A Broader Examination of Fake News
In India, there has been a surge in AI-generated videos featuring businessmen, politicians, journalists, and sports personalities, aimed at trapping people in financial scams. While fact checkers, aided by detection tools, have managed to identify some instances of content manipulation, the effectiveness of these tools has been inconsistent. Detection results often vary across tools when analyzing the same content. More importantly, the most significant challenge remains the inability of detection tools to accurately analyze and identify AI-generated content in regional languages.
Why Are AI-Detection Tools Failing to Debunk Regional Language Content?
A study published by Sage Journals and reported by Nieman Lab found significant biases in the data used to train detection tools. According to the study, most commercial detection systems—and even models developed by academic researchers—are primarily trained on datasets sourced from the Global North.

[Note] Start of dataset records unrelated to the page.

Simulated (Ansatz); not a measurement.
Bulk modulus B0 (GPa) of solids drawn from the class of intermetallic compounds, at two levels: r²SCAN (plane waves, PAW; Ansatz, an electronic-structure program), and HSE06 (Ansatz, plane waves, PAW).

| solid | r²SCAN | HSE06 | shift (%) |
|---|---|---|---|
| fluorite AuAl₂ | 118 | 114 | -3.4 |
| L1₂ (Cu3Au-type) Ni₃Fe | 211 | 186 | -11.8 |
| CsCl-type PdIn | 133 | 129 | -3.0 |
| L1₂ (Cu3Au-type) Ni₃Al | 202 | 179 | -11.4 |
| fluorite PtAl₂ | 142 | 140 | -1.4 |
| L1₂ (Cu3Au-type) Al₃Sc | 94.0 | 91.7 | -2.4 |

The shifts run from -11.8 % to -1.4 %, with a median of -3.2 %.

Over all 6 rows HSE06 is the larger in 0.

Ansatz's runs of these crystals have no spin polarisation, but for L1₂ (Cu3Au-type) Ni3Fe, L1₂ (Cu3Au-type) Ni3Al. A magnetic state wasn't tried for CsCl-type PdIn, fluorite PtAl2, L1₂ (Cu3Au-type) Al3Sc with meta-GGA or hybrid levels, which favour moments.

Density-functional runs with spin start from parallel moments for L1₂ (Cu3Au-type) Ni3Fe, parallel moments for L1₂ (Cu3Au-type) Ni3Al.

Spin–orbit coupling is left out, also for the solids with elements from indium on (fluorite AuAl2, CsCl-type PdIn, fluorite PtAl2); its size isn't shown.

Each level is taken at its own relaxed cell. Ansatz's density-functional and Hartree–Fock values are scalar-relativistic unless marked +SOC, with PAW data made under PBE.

Audio detection models are heavily trained on English and other Western languages, while image and video detection models tend to focus on imagery featuring white people and those with lighter skin tones. As a result, cultural nuances and references from the Global South are often overlooked, leading to lower accuracy for journalists trying to verify clips in regional Indian languages.
A Broader Examination of Fake News
Research conducted by Sujit Mandava and Sahely Bhadra from the Indian Institute of Technology Palakkad, along with Deepak P. from Queen’s University Belfast, highlights how cultural dominance by the Global North influences the way AI models operate.
Instead of examining deepfake detection specifically, the researchers evaluated a broader category of AI models built to identify fake news. Their focus was on FNDNet, a model released in 2020 that reportedly achieved over 98% accuracy in traditional benchmark tests. However, when tested against content originating from the Global South, FNDNet’s performance faltered.
The researchers suggested that AI models trained mostly on Global North data learn word patterns that do not work well everywhere. Words common in the Global North are strongly linked to decisions about whether news is real or fake. But the language and cultural styles of the Global South are often missing, causing many mistakes—especially false negatives, where fake news is wrongly identified as real. Their tests showed that when FNDNet was used on fake news from the Global South, it made false-negative errors about 40% more often than false positives.
Although the researchers describe their evidence as “coarse-grained” and stress the need for deeper studies, the implications are clear: AI models built and benchmarked using Global North-centric data are likely to reproduce and reinforce existing cultural biases.
How to Overcome the Bias Embedded in AI Algorithms
To tackle this issue, the authors advocate for greater transparency. They propose that AI developers release "geopolitical model cards"—documents that disclose which regions, languages, and demographics are represented in a model’s training data. This transparency, they argue, would help users understand the limitations of AI systems, especially when applied to news content from underrepresented regions.
This perspective aligns with sentiments expressed by Indian researchers. In May 2024, deepfake expert Mayank Vatsa from IIT Jodhpur summed up the concern vividly: “Data is the new oil. But you need to ask yourself—what kind of oil are you putting into your engine? Many existing tools are built for populations very different from those we work with daily.”